8.5. We may terminate this Agreement immediately by giving written notice to You if:
- 8.5.1. any amount due to be paid by You to Us under this Agreement is unpaid by the due date and remains unpaid upon the date that that written notice of termination is given; and
- 8.5.2. We have given to You at least 30 days’ written notice, following the failure to pay, of Our intention to terminate this Agreement in accordance with this Clause 8.5.
9. Additional terms
9.1. A party may not assign or transfer or otherwise deal in any way with any rights or obligations without the written permission of the other party, which must not be unreasonably withheld.
9.2. You shall not, without the prior written consent of Altus, employ or enter into contractual arrangements with, offer employment or contractual arrangements to, or solicit requests for employment or contracts from, any current or former employee or contractor of Altus for a period commencing on the acceptance of the Proposal and ending 12 months after termination of all contractual arrangements between you and us. If this clause is breached, we will be eligible to invoice you for 6 months of the base salary of that employee or contractor for reimbursement and replacement costs.
- 9.2.1. This clause 9.2 shall not apply to: (a) generalised solicitations of employees by use of advertisements or by bona fide search firms that are not targeted at our employees; or (b) our employee independently contacting You without any solicitation on your part.
9.3. No right will be waived by a party except by express written notice signed by that party.
9.4. If any provision of these terms and conditions is found to be invalid, unenforceable or illegal, then that provision will be deemed to be deleted to the extent necessary to remove the invalid, unenforceable or illegal portion and the balance of these terms and conditions will remain binding.
9.5. Dispute Resolution
- 9.5.1. The parties shall endeavour to settle any dispute arising out of or relating to this agreement, including with regard to its existence, validity or termination, by mediation administered by the Australian Disputes Centre (ADC).
- 9.5.2. The mediation shall be conducted in accordance with the ADC Guidelines for Commercial Mediation operating at the time the dispute is referred to ADC (the Guidelines).
- 9.5.3. The terms of the Guidelines are hereby deemed incorporated into this agreement.
- 9.5.4. In the event that the dispute has not settled within twenty-eight (28) days following referral to ADC, or such other period as agreed to in writing between the parties, the dispute shall be referred to expert determination in South Australia.

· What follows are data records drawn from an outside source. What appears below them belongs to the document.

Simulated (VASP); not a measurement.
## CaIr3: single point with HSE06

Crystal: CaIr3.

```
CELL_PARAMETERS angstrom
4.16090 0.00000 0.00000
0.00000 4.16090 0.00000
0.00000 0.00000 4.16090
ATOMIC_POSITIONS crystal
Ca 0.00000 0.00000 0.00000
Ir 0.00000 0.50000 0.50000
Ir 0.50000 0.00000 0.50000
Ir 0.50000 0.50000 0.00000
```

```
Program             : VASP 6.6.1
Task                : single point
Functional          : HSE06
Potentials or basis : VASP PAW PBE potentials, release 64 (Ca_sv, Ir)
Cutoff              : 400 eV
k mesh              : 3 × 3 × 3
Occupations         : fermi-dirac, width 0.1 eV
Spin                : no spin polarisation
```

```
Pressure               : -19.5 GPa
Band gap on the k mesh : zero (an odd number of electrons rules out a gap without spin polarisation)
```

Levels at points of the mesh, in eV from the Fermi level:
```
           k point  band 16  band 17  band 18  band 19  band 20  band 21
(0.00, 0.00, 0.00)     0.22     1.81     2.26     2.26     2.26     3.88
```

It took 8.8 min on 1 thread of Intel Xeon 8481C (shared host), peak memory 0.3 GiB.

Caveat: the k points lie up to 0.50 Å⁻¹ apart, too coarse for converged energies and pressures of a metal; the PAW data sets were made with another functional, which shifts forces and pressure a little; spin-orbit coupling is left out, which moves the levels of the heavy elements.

- 9.5.5. The expert determination shall be administered by ADC and conducted in accordance with the ADC Rules for Expert Determination operating at the time the dispute is referred to ADC (the Rules).
- 9.5.6. The terms of the Rules are hereby deemed incorporated into this agreement.
- 9.5.7. The expert shall not be the same person as the mediator unless the parties each consent in writing to the expert so acting.
- 9.5.8. This clause shall survive termination of this agreement..
9.6. Notices or other formal communications may be given by hand delivery, by mail or by email or facsimile transmission and will be deemed to be received:
- 9.6.1. in the case of hand delivery, upon delivery;
- 9.6.2. in the case of mail, three (3) business days after the date of posting the article; or
- 9.6.3. in the case of email or facsimile, upon completion of transmission (except where transmission is completed after 5:00 pm on a business day, in which case receipt is deemed to occur at 9:00 am on the next business day).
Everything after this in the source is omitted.